The Turkish invasion of Syria and growing protests in Baghdad could drive even more Christians out of the country, believes Jamal Liddawi, a partner of Release International, which provides aid to persecuted Christians.

There has been trouble in Iraq this week as at least three people were shot dead when protesters attacked the Iranian consulate in the Iraqi holy city of Karbala on Sunday night.

The protesters, who demanded that Iran stop interfering in Iraq's internal affairs, climbed the consulate's walls.

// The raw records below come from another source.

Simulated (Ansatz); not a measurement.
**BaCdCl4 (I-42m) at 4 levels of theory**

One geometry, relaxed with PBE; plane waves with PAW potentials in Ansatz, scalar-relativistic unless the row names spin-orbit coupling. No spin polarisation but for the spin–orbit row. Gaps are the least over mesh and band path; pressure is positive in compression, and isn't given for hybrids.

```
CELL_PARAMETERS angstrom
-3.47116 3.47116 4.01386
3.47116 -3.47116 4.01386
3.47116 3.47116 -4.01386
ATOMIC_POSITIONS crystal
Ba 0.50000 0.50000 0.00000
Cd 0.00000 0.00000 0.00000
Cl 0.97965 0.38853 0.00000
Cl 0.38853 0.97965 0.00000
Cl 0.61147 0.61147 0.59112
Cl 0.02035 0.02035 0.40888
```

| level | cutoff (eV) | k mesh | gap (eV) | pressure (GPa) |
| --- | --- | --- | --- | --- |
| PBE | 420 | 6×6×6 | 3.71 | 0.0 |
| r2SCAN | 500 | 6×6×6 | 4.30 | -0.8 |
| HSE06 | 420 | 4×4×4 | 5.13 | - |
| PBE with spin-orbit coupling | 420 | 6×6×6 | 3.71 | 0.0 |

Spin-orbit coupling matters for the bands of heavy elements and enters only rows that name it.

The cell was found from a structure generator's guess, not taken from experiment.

Only around 300,000 Christians remain in Iraq from a peak of 1.8 million in the year 2000. They've been driven out by conflict and insecurity. Many more are now anxious to leave, says Liddawi: "Most of the Christians have lost hope. Many of them are applying to leave the country, and if they can, they will."

Jamal Liddawi is working with Release International to support refugees in Erbil, the principal city of Kurdistan, in northern Iraq.

The recent Turkish invasion of neighbouring Syria is threatening to drive a new wave of refugees into the region.

"The Kurdistan government are preparing for between 100,000 and 200,000 refugees," says Jamal. "They're preparing for a big number to come."

The Release partner says the Kurdish people in northern Iraq were shocked by the American decision to pull their troops out of Syria, which precipitated the Turkish invasion.

"The Kurds feel betrayed by the US decision to take their troops out of the north. They believe it has given the Turks the right to invade the Kurdish area in Syria. Many people have been killed. This has impacted Kurdistan because even more refugees are now coming into the region. Everybody's confused and shocked by the decision."

The street protests in Baghdad and Karbala, to the south, are deepening that sense of insecurity.
Hundreds have been killed in continuing protests over government corruption, high unemployment and the influence of Iran in the country. As a result, many of Iraq's remaining Christians now want to leave.

Many have already fled to Erbil, where the Kurds have given them safe haven. Some 50,000 others are said to be scattered across the plains of Nineveh, in towns and villages near Mosul, which until recently was occupied by Islamic State.

Many Iraqis have been refugees several times over, driven out by the Gulf War, insurgency and IS fighters. They've had enough, believes Liddawi: "For the last hundred years they have been under attack. They have lost hope. They have lost the desire to rebuild again."

He says there are now more than 6,000 Christian families across the border in Jordan, who have been trying for up to six years to get asylum in the West. "We encourage them to go back to Iraq but their homes have been burned down, there's no water or electricity, there are no jobs and some of their villages still don't have schools," he said.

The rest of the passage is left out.